Three students in Dundee have designed a handbag which berates you for spending money when you try to use your credit card.

A Ray Winstone-like voice is programmed to say "Don't even think about it" and "Put it down, put it back" as soon as the card is removed from the bag.

Rebecca Smith, Leanne Fischler and Kirsty Sneddon created the bag for a degree project.

The fourth-year students said the design was "very conceptual".

All three are in their final year at Duncan of Jordanstone College of Art and Design in Dundee.

The bag - designed to be a "unisex satchel" - has all the electronics hidden inside a false bottom.

A slot has been sewn in for a credit card which conceals an led light and a sensor which acts as a trigger to play the voice recordings.

Ms Fischler, 21, said: "As soon as you take the credit card out, it sends a signal and inside the bag we have a whole load of electronics which we coded ourselves using a platform called Arduino.

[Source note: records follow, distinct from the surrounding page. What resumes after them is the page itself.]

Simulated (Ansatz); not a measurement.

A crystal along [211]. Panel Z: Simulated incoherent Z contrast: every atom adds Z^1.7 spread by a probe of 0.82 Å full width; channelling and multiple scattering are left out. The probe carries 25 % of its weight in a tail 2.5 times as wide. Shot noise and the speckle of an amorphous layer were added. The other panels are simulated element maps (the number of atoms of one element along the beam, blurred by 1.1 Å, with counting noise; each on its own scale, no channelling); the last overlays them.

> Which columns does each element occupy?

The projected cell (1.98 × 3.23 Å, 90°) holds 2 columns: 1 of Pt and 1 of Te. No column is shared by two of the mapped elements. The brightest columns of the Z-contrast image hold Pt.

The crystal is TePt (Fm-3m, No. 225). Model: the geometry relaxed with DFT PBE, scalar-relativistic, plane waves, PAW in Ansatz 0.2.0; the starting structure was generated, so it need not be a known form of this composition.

Image caption The electronics are hidden under a false bottom on in the bag

"It receives a signal when you take the credit card out and it tells the circuit board that the credit card's moved and it starts to play sequences from our recordings."

The students said at first the bag tried to deter you from spending money, saying things like "Don't you think that's a bit much?" and "Oh, not again". After a while the bag assumes you have made the purchase and starts to "publicly embarrass you".

However, if you put the credit card back right away it rewards you with a gruff: "I knew you could 'ear me".

Ms Smith, 21, told BBC Scotland they had been asked to make a project with an "element of whispering".

She said they had designed the bag as a concept, rather than hoping it would be manufactured for the mass-market.

"We're all passionate about using design to create change and starting conversations," she said.

"We want people to see it and interact with it."